In this scenario, UUI is inserted by an application which utilizes a SIP redirect server. The UUI is then included in the INVITE request sent by the originating UA to the terminating UA. In this case, the originating UA does not necessarily need to support the UUI mechanism but does need to support the SIP redirection mechanism used to include the UUI data. Two examples of UUI with redirection (transfer and diversion) are defined in [ANSII] and [ETSI].

Note that this case may not precisely map to an equivalent ISDN service use case. This is because there is no one-to-one mapping between elements in a SIP network and elements in an ISDN network. Also, there is not an exact one-to-one mapping between SIP call control and ISDN call control. However, this should not prevent the usage of SIP call control UUI in these cases. Instead, these slight differences between the SIP UUI mechanism and the ISDN service need to be carefully noted and discussed in an interworking specification.

Figure 2 shows this scenario, with the Redirect inserting UUI which is then included in the INVITE request F4 send to the terminating UA.

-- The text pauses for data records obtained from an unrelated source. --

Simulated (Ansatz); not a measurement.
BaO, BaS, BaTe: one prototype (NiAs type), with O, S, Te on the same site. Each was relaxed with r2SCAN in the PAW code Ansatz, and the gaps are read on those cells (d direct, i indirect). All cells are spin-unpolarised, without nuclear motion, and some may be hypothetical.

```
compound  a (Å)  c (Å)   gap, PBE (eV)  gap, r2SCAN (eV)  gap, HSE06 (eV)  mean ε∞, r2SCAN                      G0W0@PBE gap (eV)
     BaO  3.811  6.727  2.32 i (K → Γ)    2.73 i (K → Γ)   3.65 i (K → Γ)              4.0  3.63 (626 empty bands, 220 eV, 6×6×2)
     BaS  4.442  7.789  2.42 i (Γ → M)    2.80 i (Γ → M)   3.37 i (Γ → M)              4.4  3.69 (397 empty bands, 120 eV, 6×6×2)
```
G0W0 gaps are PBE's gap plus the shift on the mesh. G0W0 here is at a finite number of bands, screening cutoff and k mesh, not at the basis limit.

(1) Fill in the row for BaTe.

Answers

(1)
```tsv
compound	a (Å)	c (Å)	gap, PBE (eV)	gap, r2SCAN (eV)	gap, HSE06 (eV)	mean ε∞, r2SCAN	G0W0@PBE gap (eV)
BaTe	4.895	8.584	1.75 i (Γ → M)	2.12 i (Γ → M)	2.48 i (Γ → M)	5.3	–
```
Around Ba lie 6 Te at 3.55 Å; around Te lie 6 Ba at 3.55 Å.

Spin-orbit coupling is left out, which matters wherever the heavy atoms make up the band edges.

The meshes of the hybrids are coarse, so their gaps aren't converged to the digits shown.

         Originating UA        Redirect Server      Terminating UA
                |                    |                    | 
                |          INVITE F1 |                    | 
                |------------------->|                    | 
                | 302 Moved (UUI) F2 |                    | 
                |<-------------------|                    | 
                |            ACK F3  |                    | 
                |------------------->|                    | 
                |  INVITE (UUI) F4   |                    | 
                |  200 OK F5                              | 
                |  ACK F6                                 | 

Figure 2. Call flow with UUI exchanged between Redirect Server and Terminating UA.

A common example application of this call flow is an Automatic Call Distributer (ACD) in a PSTN contact center. The originator would be a PSTN gateway. The ACD would act as a Redirect Server, inserting UUI based on called number, calling number, time of day, and other information. The resulting UUI would be passed to the agent's handset which acts as the terminating UA. The UUI could be used to lookup information for rendering to the agent at the time of call answering.

This redirection scenario, and the referral scenario in the next section, are the most important scenarios for contact center applications. Incoming calls to a contact center almost always are redirected or referred to a final destination, sometimes multiple times, based on collected information and business logic. The ability to pass along UUI in these call redirection scenarios is critical.

2.4. Referral

In this scenario, the application uses a UA to initiate a referral, which causes an INVITE request to be generated between the originating UA and terminating UA with UUI data inserted by the Referrer UA. Note that this REFER method [RFC3515] could be part of a transfer operation or it might be unrelated to an existing call, such as out-of-dialog REFER request. In some cases, this call flow is used in place of the redirection call flow:  the referrer immediately answers the call and then sends the REFER request.  This scenario is shown in Figure 3.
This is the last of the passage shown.